I have a vocabulary with phonetics here(the extracted password is: 1234
). I import these contents by saving the docx
file as an XML
file.
Import["D:\\360Downloads\\考博英语10000词汇表.docx", "Text",
CharacterEncoding -> "UTF-8"]
Import["C:\\Users\\***\\Desktop\\考博英语10000词汇表\\考博英语10000词汇表.xml", "CDATA", CharacterEncoding -> "UTF-8"]
However, after importing this XML
file with the above method, there are a lot of errors in phonetic information.
Import["C:\\Users\\***\\Desktop\\考博英语10000词汇表\\考博英语10000词汇表.xml", \
"Plaintext", CharacterEncoding -> "UTF-8"]
When I use the above code to import the data of this file, many unnecessary line breaks appear.
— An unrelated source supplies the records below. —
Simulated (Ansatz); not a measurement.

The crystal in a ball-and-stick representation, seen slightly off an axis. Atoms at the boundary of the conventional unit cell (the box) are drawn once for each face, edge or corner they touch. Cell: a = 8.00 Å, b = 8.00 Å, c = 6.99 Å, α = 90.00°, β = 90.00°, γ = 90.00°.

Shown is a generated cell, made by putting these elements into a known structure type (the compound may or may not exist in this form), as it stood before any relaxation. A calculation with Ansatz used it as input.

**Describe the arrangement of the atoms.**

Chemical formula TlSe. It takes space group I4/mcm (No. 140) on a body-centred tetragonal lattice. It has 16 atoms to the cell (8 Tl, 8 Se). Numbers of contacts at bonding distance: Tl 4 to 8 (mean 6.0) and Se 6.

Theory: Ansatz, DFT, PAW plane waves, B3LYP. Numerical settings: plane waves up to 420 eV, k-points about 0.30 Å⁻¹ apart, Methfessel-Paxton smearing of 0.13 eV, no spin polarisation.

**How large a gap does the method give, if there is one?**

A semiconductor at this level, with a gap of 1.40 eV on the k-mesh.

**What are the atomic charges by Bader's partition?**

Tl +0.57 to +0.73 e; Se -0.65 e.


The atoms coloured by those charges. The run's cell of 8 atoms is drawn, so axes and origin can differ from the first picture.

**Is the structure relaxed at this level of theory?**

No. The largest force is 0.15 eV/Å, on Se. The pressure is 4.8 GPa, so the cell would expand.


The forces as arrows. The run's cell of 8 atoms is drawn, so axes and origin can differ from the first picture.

I tried to typeset it by function StringCases
, but failed:
s = StringReplace[
Import["C:\\Users\\***\\Desktop\\考博英语10000词汇表\\考博英语10000词汇表.\
xml", "Plaintext", CharacterEncoding -> "UTF-8"], "\n" -> ""];
StringCases[s, (x : CharacterRange["a", "z"] ..) ~~ (y__ /;
StringFreeQ[y, "["]) ~~ CharacterRange["a", "z"] .. ~~
"[" ~~ __ ~~ "]" :> {x, y}]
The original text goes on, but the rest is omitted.